Alexander “Sandy” Welsh, UCLA professor emeritus of English and one of the leading scholars of his time in the field of British prose, died April 11. He was 84.
Welsh, whose scholarship and teaching included 19th-century studies, Shakespeare and James Joyce, law and literature, ethics and literature, social and literary history, comparative studies in the novel and drama and Freud studies, taught at Yale University and the University of Pittsburgh before joining UCLA in 1980. He rejoined Yale in 1991.
During the course of his career, Welsh wrote many books, including “The City of Dickens” (1971), “Reflections on the Hero as Quixote” (1981), “From Copyright to Copperfield: The Identity of Dickens” (1987), “Hamlet in His Modern Guises” (2001), “What is Honor? A Question of Moral Imperatives” (2008) and “The Humanist Comedy” (2014). He also edited a number of other books.

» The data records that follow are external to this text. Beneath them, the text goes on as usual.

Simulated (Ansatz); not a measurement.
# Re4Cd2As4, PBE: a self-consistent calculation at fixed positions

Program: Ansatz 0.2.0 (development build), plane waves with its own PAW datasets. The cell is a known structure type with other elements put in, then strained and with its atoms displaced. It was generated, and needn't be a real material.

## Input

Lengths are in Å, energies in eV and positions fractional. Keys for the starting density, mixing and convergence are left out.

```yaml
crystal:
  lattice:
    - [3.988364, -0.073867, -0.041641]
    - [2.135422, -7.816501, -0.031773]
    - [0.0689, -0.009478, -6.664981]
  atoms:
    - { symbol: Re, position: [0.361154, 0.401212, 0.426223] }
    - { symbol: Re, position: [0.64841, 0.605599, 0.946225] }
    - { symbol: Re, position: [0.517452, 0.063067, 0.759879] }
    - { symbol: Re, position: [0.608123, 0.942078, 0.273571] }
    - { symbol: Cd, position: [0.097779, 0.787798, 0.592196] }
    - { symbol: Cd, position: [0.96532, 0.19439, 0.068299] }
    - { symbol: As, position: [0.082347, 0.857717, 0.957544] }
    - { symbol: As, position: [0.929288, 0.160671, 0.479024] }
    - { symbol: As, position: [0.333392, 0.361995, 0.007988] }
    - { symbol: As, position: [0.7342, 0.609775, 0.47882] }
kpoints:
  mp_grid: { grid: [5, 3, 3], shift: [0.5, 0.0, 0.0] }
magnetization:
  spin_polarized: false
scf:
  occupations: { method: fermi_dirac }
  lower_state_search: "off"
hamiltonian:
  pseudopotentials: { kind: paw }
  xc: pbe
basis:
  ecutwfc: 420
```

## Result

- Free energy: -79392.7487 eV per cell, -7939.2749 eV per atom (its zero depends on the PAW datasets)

In addition, Welsh received fellowships from the John Simon Guggenheim Memorial Foundation, the National Endowment for the Humanities, the Rockefeller Foundation and the National Humanities Center. He was also a Harvard National Scholar and served with the U.S. Army in Germany.
Welsh is survived by longtime partner Ruth Yeazell and his children Molly Welsh Hoffman, Thomas Welsh and William Douglas Welsh.